Shortlisted for this year’s Booker Prize, 'The Bee Sting' by Paul Murray is a scintillating piece of storytelling revolving round the lives of four members of an affluent Irish family as their comfortable lives come tumbling down around them.
- best book club reads -
THE BEE STING
BY PAUL MURRAY
Shortlisted for this year’s Booker Prize, 'The Bee Sting' by Paul Murray is a scintillating piece of storytelling revolving round the lives of four members of an affluent Irish family as their comfortable lives come tumbling down around them. A luminous and exhilarating read.
We soon discover that life for Dickie Barnes is not going as planned. His car business is failing due to the economic downturn. His teenage daughter Cassie who hopes to follow Dickie’s own path and go to Trinity University seems to be going off the rails and drinking and 12-year-old PJ, his not particularly cool son, is being bullied and ostracised. Even his beautiful and loyal wife Imelda seems preoccupied and angry with him for spoiling their comfortable life. Having grown up in poverty and an abusive environment she certainly doesn’t want to return to her previous existence of shame and insecurity.

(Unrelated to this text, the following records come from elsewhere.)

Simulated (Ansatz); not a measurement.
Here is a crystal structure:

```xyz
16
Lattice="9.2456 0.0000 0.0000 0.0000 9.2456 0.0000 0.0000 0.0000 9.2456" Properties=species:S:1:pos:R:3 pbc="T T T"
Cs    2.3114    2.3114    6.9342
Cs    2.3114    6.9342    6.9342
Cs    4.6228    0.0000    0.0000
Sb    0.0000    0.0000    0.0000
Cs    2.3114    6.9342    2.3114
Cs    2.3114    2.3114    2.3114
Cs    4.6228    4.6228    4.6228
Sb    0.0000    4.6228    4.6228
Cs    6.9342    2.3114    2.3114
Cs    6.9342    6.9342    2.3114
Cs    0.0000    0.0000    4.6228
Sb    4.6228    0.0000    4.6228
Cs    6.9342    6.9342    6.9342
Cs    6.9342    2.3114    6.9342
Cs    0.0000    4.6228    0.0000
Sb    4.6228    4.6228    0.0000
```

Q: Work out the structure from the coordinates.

The book becomes tragically comical as it seems the whole family live in terror. Dickie’s life further unravels as Murray introduces his and Imelda’s back story and why are there no photos of Dickie and Imelda’s wedding? Dickie’s answer to his own predicament and the family’s imminent crisis is to spend every minute of every day building an apocalypse proof bunker with the local oddball handyman called Victor, even roping in poor helpless PJ on the basis that when the impending climate change judgement day arrives they will take retreat to their underground bolthole. Meanwhile Cassie dislikes everyone and everything (including her own boyfriend!) with the exception of her best friend Elaine, a rich good time party girl. This destructive relationship takes on a pivotal role later in the book.
As the relationship between Dickie and Imelda worsens, PJ dreads being sent to boarding school and so seeks refuge in an online friend who invites him to stay in Dublin. As for his faithful wife Imelda, she is haunted by ghosts from her past, which all seems to stem from the death of Dickie’s brother Frank, and the infamous bee sting on her wedding day. But it is the ghosts from the past which cause their paths to converge with horrifying consequences.
Murray has a gift for impressive storytelling, often finding humour in the darkest moments of tragedy. He also has a wonderful knack of switching the rhythm of his writing using different punctuation. The sections told through Imelda contain no fullstops and are like a stream of consciousness, illustrating her lack of education and impulsive actions. The last section of the book switches to third person. It is a nail-biting finish and certainly has a sting in the tail as the Barnes family’s past comes to a head and they hurtle towards their dramatic finale. It makes for a tense and brilliant climax and is sure to leave you and your book club with many questions.
At 643 pages long it is an epic story but Murray has certainly created a highly entertaining rollercoaster of a read which will make you laugh and cry in equal measure.